Sikhs, Jats, Rajpoots, Gurkhas become fodder for Idol worshipers.

All of the above stated communities had the worst history in this country, their ancestors fought long battles in different names. For what reasons?

Rajpoot girls used to commit sati or kill themselves, newborn Jat girls were also killed, Gurkha girls land up in bad places, same happened with Sikh women.

And who were they fighting with and in the name of what? They were fighting with people, who are their own blood, write same family names, eat same food, talk same language. Look at Punjab it is same right across border in Pakistan, look at Kashmir it is again same right across border, we find similarities all the way till Afghanistan and Iran.

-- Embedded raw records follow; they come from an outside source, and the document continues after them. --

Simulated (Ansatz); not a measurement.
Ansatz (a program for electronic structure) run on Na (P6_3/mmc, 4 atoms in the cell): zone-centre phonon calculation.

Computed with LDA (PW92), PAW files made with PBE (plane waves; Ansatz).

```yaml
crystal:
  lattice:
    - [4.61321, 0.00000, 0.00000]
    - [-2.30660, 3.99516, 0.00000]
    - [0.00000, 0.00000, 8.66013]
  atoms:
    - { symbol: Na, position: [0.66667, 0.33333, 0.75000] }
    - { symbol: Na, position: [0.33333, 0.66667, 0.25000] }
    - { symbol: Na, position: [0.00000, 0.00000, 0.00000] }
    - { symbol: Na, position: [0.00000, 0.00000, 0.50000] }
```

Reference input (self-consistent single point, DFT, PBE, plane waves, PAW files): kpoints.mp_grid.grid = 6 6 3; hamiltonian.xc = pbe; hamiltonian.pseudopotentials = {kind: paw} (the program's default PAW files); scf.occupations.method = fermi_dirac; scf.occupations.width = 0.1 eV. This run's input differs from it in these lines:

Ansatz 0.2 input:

These communities were the greatest doers as they were also the best farmers and warriors, yet, they seem to be most exploited people. North Indian girls marrying south Indian boys is again a story going wrong. There is already a bad male female ratio in north India.

Name any war, name any event and count the number of people who stood up for fighting and saving the day, you will find maximum people from these communities most of the people from north west of India, yet at national or state level these people are at the worst receiving end.

upendersingh
February 15th, 2014, 02:21 PM
The whole story is : Sikhs were raised from Hindus to fight against Mughals. Afterwards they started considering themselves different than Hindus. It is like all army men start considering themselves different than the other Indians. Moreover some of those so called Sikhs started demanding separate Khalistan for them. Was it fair? I wondered to know that this so called Khalistan was not consisted of Just Punjab (where even 45% Hindus also live), but it included half of North India. Was there any limit of foolishness? Just 2% Sikhs (and Khalistan supporters far less) wanted to seize 50% India. A foolish so called saint Bhindrawala got around 2000 Sikhs killed in Operation Blue Star, then around 5000 Sikhs in Delhi and then during the militancy era in Punjab uncountable Sikhs were killed (may be 3000+). So 10000+ Sikhs (mostly innocent) got killed because of a foolish person. And still where is that Khalistan?
When a dozens of Jats got killed in Muzaffarnagar recently then I lost my sleep for some nights. I wonder how do Sikhs feel? A foolish person has given a heavy and black spot on whole of his community.

swaich
February 15th, 2014, 04:24 PM
The whole story is : Sikhs were raised from Hindus to fight against Mughals. Afterwards they started considering themselves different than Hindus. It is like all army men start considering themselves different than the other Indians. Moreover some of those so called Sikhs started demanding separate Khalistan for them. Was it fair? I wondered to know that this so called Khalistan was not consisted of Just Punjab (where even 45% Hindus also live), but it included half of North India. Was there any limit of foolishness? Just 2% Sikhs (and Khalistan supporters far less) wanted to seize 50% India. A foolish so called saint Bhindrawala got around 2000 Sikhs killed in Operation Blue Star, then around 5000 Sikhs in Delhi and then during the militancy era in Punjab uncountable Sikhs were killed (may be 3000+). So 10000+ Sikhs (mostly innocent) got killed because of a foolish person. And still where is that Khalistan?
When a dozens of Jats got killed in Muzaffarnagar recently then I lost my sleep for some nights. I wonder how do Sikhs feel? A foolish person has given a heavy and black spot on whole of his community.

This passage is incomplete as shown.